This the first image of how UK retailer PC World's carbon-neutral desktop could look when it is released in October.
The desktop will come with a recycled aluminium case and use sustainable forested wood in the screen bezel, mouse and keyboard, and the company is purchasing carbon offsets to match the consequences of its manufacturing process.
PC World says that at around 40 watts, its PC will use between 13 and 17 percent of the energy of a standard desktop and will retail for around £399, with the screen costing an extra £100. PC World also claims that the screen, mouse and keyboard casings will be made from sustainable beech, ash or sapele making them the first mass-market wooden computer accessories.
In addition, the case is designed to act as a heatsink for the processor, and by using an external power supply the computer will be fanless. PC World also claims that despite the energy efficiency, the machine will have the same capacity as a standard desktop.
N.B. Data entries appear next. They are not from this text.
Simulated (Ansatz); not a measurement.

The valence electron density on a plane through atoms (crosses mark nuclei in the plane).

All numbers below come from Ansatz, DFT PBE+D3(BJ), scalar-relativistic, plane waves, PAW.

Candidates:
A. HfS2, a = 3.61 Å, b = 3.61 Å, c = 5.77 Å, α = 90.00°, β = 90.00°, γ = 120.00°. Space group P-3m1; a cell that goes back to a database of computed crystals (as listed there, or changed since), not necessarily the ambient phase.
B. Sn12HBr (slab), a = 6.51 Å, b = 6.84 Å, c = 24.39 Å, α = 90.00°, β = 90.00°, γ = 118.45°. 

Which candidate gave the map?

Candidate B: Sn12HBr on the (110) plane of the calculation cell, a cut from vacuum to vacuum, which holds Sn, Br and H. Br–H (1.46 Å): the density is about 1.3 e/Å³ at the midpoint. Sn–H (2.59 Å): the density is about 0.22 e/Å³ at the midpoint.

Despite the attempts to make the PC as efficient as possible, PC World has attracted some criticism for its decision to base the desktop around Microsoft's Vista operating system which has been labelled by some industry watchers as the company's most power-hungry operating system ever.
PC World defended its decision with the following statement: "One of the key drivers in the technology industry is the development of components that utilise lower levels of power and generate lower levels of heat whilst at the same time increasing the speed, processing power and capability of PCs. Our approach to this project is to look holistically at the construction of the PC and we believe that Windows Vista's power-management capabilities are an integral, important and hugely beneficial element of this project."
Last month, Taiwanese chipmaker Via partnered with South African hardware maker Mecer on an energy-efficient PC aimed at schools in the developing world.
The Mecer Education PC is powered by the energy-efficient 1.5GHz Via C7-D desktop processor, which makes it "ideally suited for Africa's straining electricity infrastructure", the companies claim.